Figure 6 shows an example of the boomerang observation. In the top panel the return flux is shown in the spin-phase vs time plane. The electrons are observed twice per spin when the gyration plus ExB drift brings them back to the spacecraft. The second panel shows the time of flight of the returning electrons as normalized by the period of the modulation. The separation between the times of flights of two returning beams gives the electric field. The bottom three panels show three components of the electric field where the spin axis component Ez is derived by assuming E•B = 0. Good agreements are seen with the measurements by the double probe (solid curves). The third panel shows the magnetic field which is obtained by summing the times of flights of the two return beams. An advantage of the boomerang method is that it is free from an offset, so that comparison with the fluxgate measurement (solid curve) reveals an offset of the latter [Tsuruda et al., 1996].

Waveform Capture:  The plasma wave experiment on board GEOTAIL includes the waveform capture in which two components of the electric field and three components of the magnetic field are recorded at a sampling frequency of 12 kHz and stored in the onboard memory for a period of 8.7 s. The stored data are read out and telemetered to the ground in 275 s. This waveform capture has made it possible to measure the wave form and determine the wave vector, polarization, and Poynting flux with a very high time resolution.

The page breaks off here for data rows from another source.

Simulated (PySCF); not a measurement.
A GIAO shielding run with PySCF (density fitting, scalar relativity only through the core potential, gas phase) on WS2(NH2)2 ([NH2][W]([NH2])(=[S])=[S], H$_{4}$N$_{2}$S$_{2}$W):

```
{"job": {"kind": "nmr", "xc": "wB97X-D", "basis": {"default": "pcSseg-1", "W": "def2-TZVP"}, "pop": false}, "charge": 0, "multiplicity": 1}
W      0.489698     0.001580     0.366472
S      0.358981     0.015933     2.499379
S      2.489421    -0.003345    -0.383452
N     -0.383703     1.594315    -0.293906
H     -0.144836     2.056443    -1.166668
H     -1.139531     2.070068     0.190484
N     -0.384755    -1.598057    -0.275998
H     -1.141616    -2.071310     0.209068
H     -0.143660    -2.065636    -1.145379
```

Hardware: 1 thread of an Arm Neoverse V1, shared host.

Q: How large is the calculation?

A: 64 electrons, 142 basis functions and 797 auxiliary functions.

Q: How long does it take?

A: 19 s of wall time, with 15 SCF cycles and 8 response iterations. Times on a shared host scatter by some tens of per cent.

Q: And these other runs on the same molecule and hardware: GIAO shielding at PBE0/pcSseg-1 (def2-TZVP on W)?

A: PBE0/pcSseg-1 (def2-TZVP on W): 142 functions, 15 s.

One of the notable accomplishments of the waveform capture experiment is the clarification of the nature of what used to be called the Broad Band Electrostatic Noise (BEN). The waves of this kind has been so designated as they appear as broadband noise in the spectral data. The waveform capture has revealed, however, that BEN in fact consists of isolated bipolar pulses (or trains thereof). From the comparison of the observations by a pair of spinning antennas, it has been shown that the pulses represent isolated potential wells propagating in the direction parallel to the ambient magnetic field [Kojima et al., 1996]. On the other hand, the Poynting directions of the chorus emissions have been derived with the high time resolution data and they suggest generation around the dayside geomagnetic equator [Nagano et al., 1996].

Three-dimensional Velocity Distribution Functions of Ions and Electrons:  GEOTAIL carries onboard two sets of plasma detectors. One of them (LEP) has large geometric factors (on the order of 10-4 and 10-3 cm2 str eV/eV for electrons and ions, respectively) to measure the tenuous magnetotail plasma with high time resolution. The capability of the instrument is expressed, for example, in the studies of the multiple ion species (H+, He+, O+) that stream tailward in the tail lobe. While density and streaming velocity of H+ are well correlated, such correlation are not seen for O+ reflecting the difference in their supply mechanisms [Seki et al., 1996].

The other plasma instrument (CPI) has demonstrated that, even when the bulk flow speed is very low, the three-dimensional velocity distribution of ions in the near-Earth plasma sheet shows pitch angle anisotropies that appear to be the memory of their acceleration and transport in the more distant tail [Frank et al., 1996].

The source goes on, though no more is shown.